Did Vermeer’s Kitchen maid, an icon of Dutchness, have an older, Italian sister? Schwartz finds her resemblance to an earlier, unjustifiedly doubted, Vermeer copy after an Italian painting of a saint so convincing that he sticks his neck out to argue that she does.
On short notice, I agreed to give a lecture at Dutch Heritage Amsterdam, a museum on the Amstel that until 3 March 2022 was known as the Hermitage Amsterdam. At its founding in 2004 it was a daughter institution to the State Hermitage Museum in St. Petersburg, part of an ambitious project by the director of the Hermitage, Mikhail Piotrovsky, to spread the riches of his museum worldwide. As praiseworthy as it was, Piotrovsky’s plan was star-crossed from early on. Two other annexes, in Somerset House in London and the Venetian Hotel in Las Vegas (in space shared with the Kunsthistorisches Museum and the Guggenheim), were unable to rise above the financial and political complications attending this outreach, up to and including the murder in London of Aleksandr Litvinenko. Amsterdam held out until one week after the tragic Russian invasion of Ukraine, when the Amsterdam location removed the m from its name and shipped back to St. Petersburg the recently opened exhibition of Russian avant-garde art of the early twentieth century.
Johannes Vermeer, The kitchen maid (also known as The milkmaid), ca. 1658-59
Oil on canvas, 45.5 x 41 cm
Amsterdam, Rijksmuseum (SK-A-2344)
In a gesture of encouragement, the Rijksmuseum gave Dutch Heritage Amsterdam the loan of one of its greatest treasures, Johannes Vermeer’s Kitchen maid. It forms a one-work exhibition, and it was on this work that I was asked to speak.
Looking again at that overfamiliar image and its place in Vermeer’s oeuvre, I was struck by a resemblance that I had not noticed earlier, between the Kitchen maid and a somewhat earlier painting by Vermeer of a woman at work. I show them close up.

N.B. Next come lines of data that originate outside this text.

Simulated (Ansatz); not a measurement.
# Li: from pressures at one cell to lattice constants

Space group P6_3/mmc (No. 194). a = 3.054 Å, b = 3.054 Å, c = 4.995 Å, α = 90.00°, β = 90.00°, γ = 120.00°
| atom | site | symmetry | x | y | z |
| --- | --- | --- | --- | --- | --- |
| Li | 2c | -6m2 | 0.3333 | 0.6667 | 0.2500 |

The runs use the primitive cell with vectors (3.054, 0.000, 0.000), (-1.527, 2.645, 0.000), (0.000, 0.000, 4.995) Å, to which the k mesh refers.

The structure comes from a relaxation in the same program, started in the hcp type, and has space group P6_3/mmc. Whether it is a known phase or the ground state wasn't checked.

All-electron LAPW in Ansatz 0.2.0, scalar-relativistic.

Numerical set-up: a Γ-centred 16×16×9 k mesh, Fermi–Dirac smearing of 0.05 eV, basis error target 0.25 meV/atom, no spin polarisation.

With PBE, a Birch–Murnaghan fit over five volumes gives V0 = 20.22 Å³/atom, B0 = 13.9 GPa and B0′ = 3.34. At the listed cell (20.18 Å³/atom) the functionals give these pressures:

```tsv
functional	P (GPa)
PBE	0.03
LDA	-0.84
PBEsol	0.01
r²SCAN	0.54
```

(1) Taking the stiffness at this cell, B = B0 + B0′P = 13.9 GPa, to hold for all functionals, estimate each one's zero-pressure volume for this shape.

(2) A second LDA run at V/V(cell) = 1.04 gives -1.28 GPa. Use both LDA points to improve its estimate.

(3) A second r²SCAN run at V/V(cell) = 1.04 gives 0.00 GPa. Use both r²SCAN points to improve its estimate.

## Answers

Both women are concentrating intensely on the performance of a modest duty, bringing a trickle of fluid into a receptacle. The turn of their bodies and their poses are similar. Their outlines against the backgrounds follow a similar sequence of curves. The angle of their heads is so close as to be identical. The crown of hair falling onto the fine lady’s shoulders is substituted in the Kitchen maid by a white cap with nearly the same form. With the fall of light coming from the same direction, the light and shadow on their foreheads and faces follow the same pattern, including a reflection on their foreheads.
The painting on the left is inscribed with the year 1655, that on the right is dated on stylistic grounds to the latter 1650s. In any classroom lecture on formal development within Vermeer’s work, this would seem to be as clear a case as you could wish for of the artist modulating an earlier solution into a later one, domesticating a motif from a history subject for use in the household, moving a foreground figure deeper into space, transforming an element from a conventional iconography into a highly personal creation. That this comparison has not been made in textbooks or specialist literature is due, I believe, to the extreme difference in meaning between the two images and the nearly sacrosanct status of the Kitchen maid. Added to this is the refusal, on the part of most students of Dutch painting and of the general public as well, to believe that the painting on the left could have been made by Vermeer at all. As even the agnostic David Littlejohn wrote (The Hudson Review, Summer 1996): “If it is by Vermeer, I’m glad he quickly moved on to other subjects.”
On a previous occasion, in Schwartzlist 332, I wrote about the attribution issue.
Felice Ficherelli, St. Praxedis saving the blood of a martyr in an urn, 1645
Oil on canvas, 108 x 80 cm
Ferrara, Fergnani Collection
Johannes Vermeer after Felice Ficherelli, St. Praxedis, with addition of crucifix, signed and dated 1655
Oil on canvas, 101.6 x 82.6 cm
Tokyo, National Museum of Western Art (DEP.2014-0001)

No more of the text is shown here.